Duquesne's Damian Saunders celebrates the Dukes' 70-69 win vs. St. Bonaventure at the Palumbo Center -- their first A-10 win of the season.
Duquesne's Bill Clark goes up against St. Bonaventure's Michael Davenport.
By Colin Dunlap Pittsburgh Post-Gazette
You can exhale now Duquesne fans -- Melquan Bolding has allowed you to do so.
This victory, the Dukes first Atlantic 10 Conference win and their first triumph since Dec. 22, seemed like it would never get here. That's because the recent losses have been so close and this one looked like it was frittering away.
And then Bolding rose up and hammered in a winning shot to give the Dukes (10-9, 1-4) a 70-69 victory last night against St. Bonaventure (9-9, 2-3) at the A.J. Palumbo Center.
The win, which snapped a five-game losing streak, came when Bolding took in a pass in the deep corner from Damian Saunders with the Dukes trailing by two points, elevated and put in a 3-pointer with 3.5 seconds remaining.

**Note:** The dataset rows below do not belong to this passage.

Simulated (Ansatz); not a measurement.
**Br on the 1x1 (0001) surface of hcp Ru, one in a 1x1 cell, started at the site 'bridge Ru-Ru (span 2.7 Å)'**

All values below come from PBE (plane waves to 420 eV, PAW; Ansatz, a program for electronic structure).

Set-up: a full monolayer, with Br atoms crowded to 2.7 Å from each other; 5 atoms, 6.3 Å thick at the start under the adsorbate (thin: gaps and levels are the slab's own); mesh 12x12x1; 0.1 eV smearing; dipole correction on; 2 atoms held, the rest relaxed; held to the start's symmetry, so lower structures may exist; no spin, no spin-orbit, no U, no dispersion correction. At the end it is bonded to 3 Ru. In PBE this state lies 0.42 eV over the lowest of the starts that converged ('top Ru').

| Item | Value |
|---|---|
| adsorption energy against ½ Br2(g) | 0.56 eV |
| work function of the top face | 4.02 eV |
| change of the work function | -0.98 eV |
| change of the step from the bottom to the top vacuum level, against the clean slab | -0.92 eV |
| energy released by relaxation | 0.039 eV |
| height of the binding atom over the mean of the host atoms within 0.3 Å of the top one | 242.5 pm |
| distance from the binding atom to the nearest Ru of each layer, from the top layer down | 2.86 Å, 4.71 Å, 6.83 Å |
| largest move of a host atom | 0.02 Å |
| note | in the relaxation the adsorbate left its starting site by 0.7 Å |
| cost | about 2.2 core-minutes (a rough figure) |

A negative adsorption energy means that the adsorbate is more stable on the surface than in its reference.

"Damian made a great pass, he found me in the corner," Bolding said. "The play was designed for Jason [Duty] to come off the stagger. But if we didn't have that, Damian was supposed to drive baseline and he had his head up, he passed it, and I just knocked it down."
Bolding did a lot more than knock down a jump shot.
He made the lone field goal the Dukes had in the final 12:45 in a game in which they led by 15 points at halftime.
He also could have salvaged the season for the Dukes. A sixth consecutive loss, and one in which it blew a big lead, might just have sent Duquesne into a tailspin.
Saunders, who finished with 15 points, nine rebounds and that one extraordinary assist on the Dukes' final possession, felt a familiar feeling sinking in when the Bonnies began to rally.
It was just like when Duquesne lost that tight one to Richmond, just like the overtime loss at Dayton, akin to the double-overtime loss against Saint Louis and remarkably similar to the end-game collapse at Rhode Island Wednesday.
"I think everybody on our team had a mindset," Saunders said. "Like, 'OK, we had a lead, and then they came back.' But, this game was different, we told ourselves in practice that whenever we get into a close game again that we were going to finish it out."
And the Dukes did, even as St. Bonaventure sophomore big man Andrew Nicholson did his best to try to not let that happen. Nicholson finished with 29 points on 11 of 19 shooting and Dukes coach Ron Everhart used a mishmash of four players -- Saunders, Bill Clark, Morakinyo Williams and Oliver Lewinson -- in an attempt to stop him.
"And he probably could have fouled all of them out," Everhart joked afterward. "He was tremendous, and as much as we tried to double him and send other guys at him, I thought St. Bonaventure and coach [Mark] Schmidt did a great job of trying to get him isolated."
The Dukes, though, looked early on as if they weren't going to let the Bonnies -- Nicholson or no Nicholson -- impede what they wanted to do. They shot to a 9-0 advantage and then quickly made it 14-2.
In a show of athleticism and pure speed, Duquesne beat the Bonnies down the court for much of the first half, not allowing St. Bonaventure's defense to get set. That produced a 43-28 Duquesne halftime advantage.
"But there was a transformation at halftime," Schmidt said.
There sure was.
St. Bonaventure slowed the game in the second half and forced the Dukes into 5-for-22 shooting in that span, The Bonnies took their first lead with 3:28 remaining and stretched it to 68-64 with 1:13 left. The Dukes fought back and got the ball for the Saunders-to-Bolding late-game heroics only after Clark drew a charge with 22 seconds remaining.
"I think we did a lot of good things early, I think we did a lot of bad things late," Everhart said. "And thank God we made a 3-pointer at the end."